Photo of Mr William Whitelaw Mr William Whitelaw , Penrith and The Border

In 1981 the clear-up rate for recorded offences of burglary in England and Wales was 30 per cent. More recent figures are not available centrally.

Photo of Mr Edward Lyons Mr Edward Lyons , Bradford West

In view of the low percentage that the right hon. Gentleman has given, would it be right to say that a material increase in the clear-up rate, which would result in more convictions and more prison sentences, would mean that the prison system would collapse? Does he agree that the prison system survives on the low clear-up rate and that a high one would be disastrous?

Photo of Mr William Whitelaw Mr William Whitelaw , Penrith and The Border

I do not agree, especially as it is the Government's policy, for which I am responsible, to ensure that the prisons have sufficient places for those whom judges and magistrates convict for the crimes with which they are charged. My task in doing that would be much easier if the leader of the party to which the hon. and learned Gentleman now belongs had not done everything that he could to undermine the building of the prison system of the future.

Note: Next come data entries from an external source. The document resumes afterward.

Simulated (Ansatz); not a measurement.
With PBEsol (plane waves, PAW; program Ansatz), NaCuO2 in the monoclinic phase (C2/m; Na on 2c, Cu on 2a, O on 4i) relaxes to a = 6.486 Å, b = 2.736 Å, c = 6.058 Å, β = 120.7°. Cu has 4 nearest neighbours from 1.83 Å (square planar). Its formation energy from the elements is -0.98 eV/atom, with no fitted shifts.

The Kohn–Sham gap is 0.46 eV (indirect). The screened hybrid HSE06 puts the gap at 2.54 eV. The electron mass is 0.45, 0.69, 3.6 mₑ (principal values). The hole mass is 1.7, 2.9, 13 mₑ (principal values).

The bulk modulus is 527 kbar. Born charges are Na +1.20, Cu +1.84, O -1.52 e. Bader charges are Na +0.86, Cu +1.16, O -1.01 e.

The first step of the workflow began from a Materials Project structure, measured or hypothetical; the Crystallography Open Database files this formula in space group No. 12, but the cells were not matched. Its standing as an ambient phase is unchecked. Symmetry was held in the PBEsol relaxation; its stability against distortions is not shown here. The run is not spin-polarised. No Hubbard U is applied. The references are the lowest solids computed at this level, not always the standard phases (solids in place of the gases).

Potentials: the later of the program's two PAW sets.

Photo of Mr Michael Shersby Mr Michael Shersby , Hillingdon Uxbridge

Will my right hon. Friend ask the police to do everything possible to encourage members of the public to make their homes secure against burglary? Does he agree that about 80 per cent. of all burglaries could be prevented by proper precautions being taken by householders?

Photo of Mr William Whitelaw Mr William Whitelaw , Penrith and The Border

That is an important point. I am glad to say that the police, with the support of the public and many consultative groups which we are now setting up, are keen to achieve lower crime figures and to encourage crime prevention methods in houses in their areas. The more difficult it becomes for people to burgle houses, the better it will be for the community.